# Regarding the Implicit function theorem

The formulation in James R. Munkres' book Analysis on Manifolds of the Implicit Function Theorem is the following

(Implicit Function Theorem). Let $$A$$ be open in $$\mathbb{R}^{k+n}$$; let $$f:A\rightarrow \mathbb{R}^n$$ be of class $$C^r$$. Write $$f$$ in the form $$f(\boldsymbol{x},\boldsymbol{y})$$, for $$\boldsymbol{x}\in \mathbb{R}^k$$ and $$\boldsymbol{y}\in \mathbb{R}^n$$. Suppose that $$(\boldsymbol{a},\boldsymbol{b})$$ is a point of $$A$$ such that $$f(\boldsymbol{a},\boldsymbol{b}) = 0$$ and $$\det \frac{\partial f}{\partial \boldsymbol{y}}(\boldsymbol{a},\boldsymbol{b})\neq 0.$$ Then there is a neighborhood $$B$$ of $$\boldsymbol{a}$$ in $$\mathbb{R}^k$$ and a unique continuous function $$g:B\rightarrow \mathbb{R}^n$$ such that $$g(\boldsymbol{a}) = \boldsymbol{b}$$ and $$f(\boldsymbol{x},g(\boldsymbol{x})) = 0$$ for all $$\boldsymbol{x}\in B$$. The function $$g$$ is in fact of class $$C^r$$.
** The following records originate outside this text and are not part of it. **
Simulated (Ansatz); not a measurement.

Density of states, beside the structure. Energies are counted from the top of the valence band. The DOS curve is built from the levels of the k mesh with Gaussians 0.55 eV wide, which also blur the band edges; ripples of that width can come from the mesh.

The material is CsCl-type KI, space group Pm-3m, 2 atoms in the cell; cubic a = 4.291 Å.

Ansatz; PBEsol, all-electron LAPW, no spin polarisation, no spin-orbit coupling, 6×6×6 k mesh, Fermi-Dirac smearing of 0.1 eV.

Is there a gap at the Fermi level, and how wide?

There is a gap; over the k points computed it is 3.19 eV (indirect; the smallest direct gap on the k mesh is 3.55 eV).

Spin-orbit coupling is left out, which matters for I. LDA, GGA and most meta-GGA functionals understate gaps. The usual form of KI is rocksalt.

Now what I wonder is if one can conclude from this theorem that there is a neighborhood $$U$$ of $$(\boldsymbol{a},\boldsymbol{b})$$ in $$\mathbb{R}^{k+n}$$ such that for $$(\boldsymbol{x},\boldsymbol{y})\in U$$ we have that $$f(\boldsymbol{x},\boldsymbol{y}) = 0\Leftrightarrow \boldsymbol{y} = g(\boldsymbol{x}).$$

I feel instinctively that the latter does not necessarily follow directly but am curious how one can show it. I tried arguing by contradiction: that there is a sequence of points $$\{(\boldsymbol{x}_n,\boldsymbol{y}_n)\}_n$$ converging to $$(\boldsymbol{a},\boldsymbol{b})$$ such that $$f(\boldsymbol{x}_n,\boldsymbol{y}_n) = 0$$ and $$g(\boldsymbol{x}_n) \neq \boldsymbol{y_n}$$ however I could not complete the argument and would therefore be grateful for any help.

• actually you can conclude that from the proof of the theorem. I'll write up an answer shortly – peek-a-boo Jun 17 at 10:58

I'll try to adhere to the notation of the book as much as possible. Recall that $$B$$ is an open neighbourhood of $$a$$, and $$V$$ is an open neighbourhood of $$b$$ (which contains $$g(B)$$). In the book Munkres already showed explicitly that for every $$x \in B$$, we have $$f(x,g(x)) = 0$$. So all that remains to be shown is that for any $$(x,y) \in B \times V$$, if $$f(x,y) = 0$$, then $$y=g(x)$$.
Before we do so, define the projection map $$\pi_2: \Bbb{R}^k \times \Bbb{R}^n \to \Bbb{R}^n$$, by $$\begin{equation} \pi_2(x,y) = y. \end{equation}$$ Now, pick any arbitrary $$(x,y) \in B \times V$$, and suppose that $$f(x,y) = 0$$. Then, \begin{align} g(x) &:= h(x,0) \\ &:= (\pi_2\circ G)(x,0) \\ &= (\pi_2\circ G)(x,f(x,y)) \tag{since f(x,y) = 0} \\ &:= (\pi_2 \circ G)[F(x,y)] \\ &= \pi_2(x,y) \tag{since G := F^{-1}} \\ &:= y \end{align} This completes the proof. As you can see, this really follows mostly by definition of the maps constructed. But I think this result should have been included as part of the conclusion of the theorem.